Several research projects have their own web pages.


Norwegian Fish in the European Market: Market Development, Environmental Labeling, and Changing Consumer Preferences (NORFISH)

For successful marketing of Norwegian seafood, the industry needs detailed information about consumer attitudes toward Norwegian farmed and wild fish including attitudes toward future quality assurance schemes. The industry also needs information about the characteristics of various consumer segments, and analyses on how to improve the distribution chains. The principal objectives of the project are to enhance our knowledge about European consumer preferences towards Norwegian fish products and to investigate possible strategies the marine and aquaculture industry can employ to get added value in the European market. The project started on August 1, 2010 and lasts for three years. It is funded by the “Food Program” of the Research Council of Norway and is linked to the project EUROCOD that ended in March 2010. The participants of the project are from Norway, France, Iceland, and the US. 

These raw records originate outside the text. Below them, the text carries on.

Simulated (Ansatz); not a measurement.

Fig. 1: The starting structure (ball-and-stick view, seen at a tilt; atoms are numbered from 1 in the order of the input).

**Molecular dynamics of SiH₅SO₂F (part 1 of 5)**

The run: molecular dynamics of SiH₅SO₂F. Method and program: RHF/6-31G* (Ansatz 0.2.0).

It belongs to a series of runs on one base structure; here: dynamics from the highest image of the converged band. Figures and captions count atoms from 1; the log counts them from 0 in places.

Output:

Project leaders: Kyrre Rickertsen and Frode Alfnes


Ecology and Economy of Agriculture in a Changing Climate (EACC)
Climate change (CC) will affect a multitude of interlinked processes and components within agroecosystems, including their economics. A complexity of interactions between economic and ecological components within the systems precludes predictions of CC effects, based on the study of single phenomena. In EACC, we will use an established cluster of economic and natural scientific models (ECECMOD) to explore the CC effects on agriculture in Norway. In its existing form, the model cluster can use regionalized global change weather scenarios such as those created by the REGCLIM project to drive the simulation of crop yield functions, farming economy, optimal farming practice, and important environmental variables: nitrate leaching and soil erosion.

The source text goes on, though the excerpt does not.